PRINCETON: University center gains approval

By Victoria Hurley-Schubert, Staff Writer
   Another Princeton University proposal passed through the Planning Board last week, making for three major expansion projects.
   The Andlinger Center for Energy and the Environment received unanimous approval from the board on Thursday night with two conditions.
   The building will be located on a four-acre site on a 12-acre parcel at the corner of Olden Street and Prospect Avenue in the engineering quad at the eastern most extension of campus. The site contains the engineering buildings, known as E quad, Bowen Hall and a parking garage. On campus, it is diagonally situated across the campus from the proposed arts and transit neighborhood near the Dinky station.
   The Carl Fields Center and Liberation Hall will be demolished and the new buildings are nestled into space between E quad buildings and Bowen Hall. Programs that had been held in Liberation Hall and the former Osborne Fieldhouse, including Carl Fields Center, have already been relocated to 58 Prospect Avenue, across the street.
   Focus of the 103 employees working at the three-story, 128,000 square foot building will be on the study of energy and sustainable energy. The building will contain lab, classroom and administrative spaces, with lab space taking up the majority of the space. There will be 31 faculty members, 31 researchers and 41 graduate students in the building. Some of the staff will be existing staff already working on campus in various locations.
   ”This project has implications for the entire planet,” said Emily Carter, director of Andlinger. “It is meant to look for and research breakthrough discoveries in areas that will get us off fossil fuels as not just a nation, but the entire planet so we can preserve the planet.”

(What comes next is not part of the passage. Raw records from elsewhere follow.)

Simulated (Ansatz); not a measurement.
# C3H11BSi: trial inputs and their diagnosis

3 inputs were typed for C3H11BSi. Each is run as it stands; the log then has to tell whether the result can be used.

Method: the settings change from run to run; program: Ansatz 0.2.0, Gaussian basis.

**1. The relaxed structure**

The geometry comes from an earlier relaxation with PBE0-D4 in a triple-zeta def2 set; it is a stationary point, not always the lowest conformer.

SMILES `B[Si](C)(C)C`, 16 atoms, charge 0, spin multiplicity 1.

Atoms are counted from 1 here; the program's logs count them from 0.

   ”In this project what we are doing is bringing together all of our school of engineering, all the sciences, the school of architecture, the Woodrow Wilson School (of Public and International Affairs) ; anyone who is interested, they are welcome,” said Ms. Carter. “This is an opportunity, this is such an important research and education program for the university.”
   Developed by Tod Williams Billie Tsien Architects of New York, one story of the building will be below grade, with a street level and second story, working with the natural slope of the site. All of the buildings will be connected and an enclosed bridge will connect to the E quad to the new buildings.
   The buildings are organized around pubic and private gardens and feature rooftop gardens, which are key parts of the project since part of the focus of the buildings is environmental research. One garden will be public at the entrance to the complex and two private gardens will only be accessible through the buildings.
   The brick wall that runs adjacent to Olden Street and Prospect Avenue, designed by the firm McKim, Mead and White, will remain in place.
   The building will be built to LEED Silver certification standards.
   The site will include additional sidewalks and bike paths.